Down 25% Year-To-Date: Buy Chile On Overblown Political Fear by Ian Bezek

in syndication •  8 months ago 


  • Chile is the world's worst performing equity market this year.
  • That's rather surprising given the host of problems other countries have seen in 2019.
  • Chilean stocks are priced for a major recovery.
  • This idea was discussed in more depth with members of my private investing community, Ian's Insider Corner. Get started today »

If you asked investors what the worst-performing country ETF was this year, I'd bet that few would get the right answer. Surely Argentina (ARGT) would be in the running, given its huge market crash in August, right? Did Brexit throw the UK (EWU) for a loop? Turkey (TUR) comes to mind with its severe political problems earlier this year. If not those, how about Hong Kong (EWH) with its escalating protests and uncertainty around its situation with China, right?

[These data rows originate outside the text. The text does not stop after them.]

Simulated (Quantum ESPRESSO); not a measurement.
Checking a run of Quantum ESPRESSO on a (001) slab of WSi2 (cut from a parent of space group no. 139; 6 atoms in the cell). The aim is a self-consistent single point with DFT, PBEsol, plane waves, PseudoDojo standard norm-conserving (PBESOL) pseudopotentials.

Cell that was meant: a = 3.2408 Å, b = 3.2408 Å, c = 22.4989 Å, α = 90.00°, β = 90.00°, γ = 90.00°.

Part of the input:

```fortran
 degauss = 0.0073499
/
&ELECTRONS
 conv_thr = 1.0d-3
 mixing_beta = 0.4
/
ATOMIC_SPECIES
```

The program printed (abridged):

Nope, none of those are 2019's worst-performing dog. While 17 countries have produced gains of just 4% or less for the year, Chile (ECH) has only two serious rivals - Pakistan (PAK) and Nigeria (NGE) for worst country ETF of the year according to Seeking Alpha's country ETF tool:

Source. Data as of November 27th.

Given the huge gains in so many global markets this year, there's definitely good reason to give Chile and these other underperforming markets a look for a potential reversion to the mean trade going forward.

Why Chile Slumped

While the political situation in Chile hasn't garnered the same foreign press as, say, Hong Kong, investors have clearly tuned in. Things kicked off in October, when a proposed metro fare hike led to popular unrest against the unpopular right-wing government there. Things quickly escalated and within days, you started seeing massive demonstrations like this:

Source: Hugo Morales/Wikipedia

During the course of these protests, demonstrators vandalized numerous metro stations and burned down more than a dozen of them. The state responded with a curfew, a declaration of a state of emergency, and the use of the army to quell unrest. Throughout the demonstrations, in total, several thousand protesters were injured, several thousand more were arrested, and 26 people have died.

The president survived calls to step down, and instead reorganized his cabinet, dismissing many of its former members. The government also agreed to a referendum on drafting a new constitution, as the current one has remained in place since the Pinochet dictatorship days.

What's It Mean?

Unlike Argentina and its recent political happenings, it's not so clear what a worst-case scenario for Chile potentially looks like. A country like Argentina has a long history of regularly electing left-wing governments, experiencing hyperinflation, and defaulting on its sovereign debt. So this cycle potentially repeating isn't a bolt out of the blue there. By contrast, Chile has been one of South America's stalwart pro-business countries since the 1970s, so any signs of political unrest shake up investors' outlook much more.

As a result, investors are more uncertain of how far to knock down Chilean valuation multiples. Up until last year, Chile was historically one of the most expensive emerging markets with its stocks often trading at a P/E ratio of 20 and up.

This data source updates once a month; the P/E ratio is now down to ~15 with the subsequent decline in prices since the last data point.

That's with good reason, it has one of the most stable economies from a macro perspective, with sound money, a highly-respected central bank, and a diversified GDP base that counter-cyclically manages its most important resource: copper.

It was hard to get excited about Chilean stocks because their excellence was priced into the market. As such, I've rarely recommended Chilean shares despite my focus on Latin American stocks, and the fact that I've lived in the region for the past six years. In fact, my last big buy recommendation in Chile prior to this fall was on winemaker Concha y Toro back in early 2017.

In any case, though, Chilean stocks are down more than 50% from their 2018 highs, in dollar terms. And that's not because of any particular problems with the economy at present; GDP growth had been generally slow for the past five years or so and has actually improved of late. In any case, Chilean equities haven't tracked GDP growth that directly.

Until recently, you could count on the Chilean Peso to largely follow the price of copper.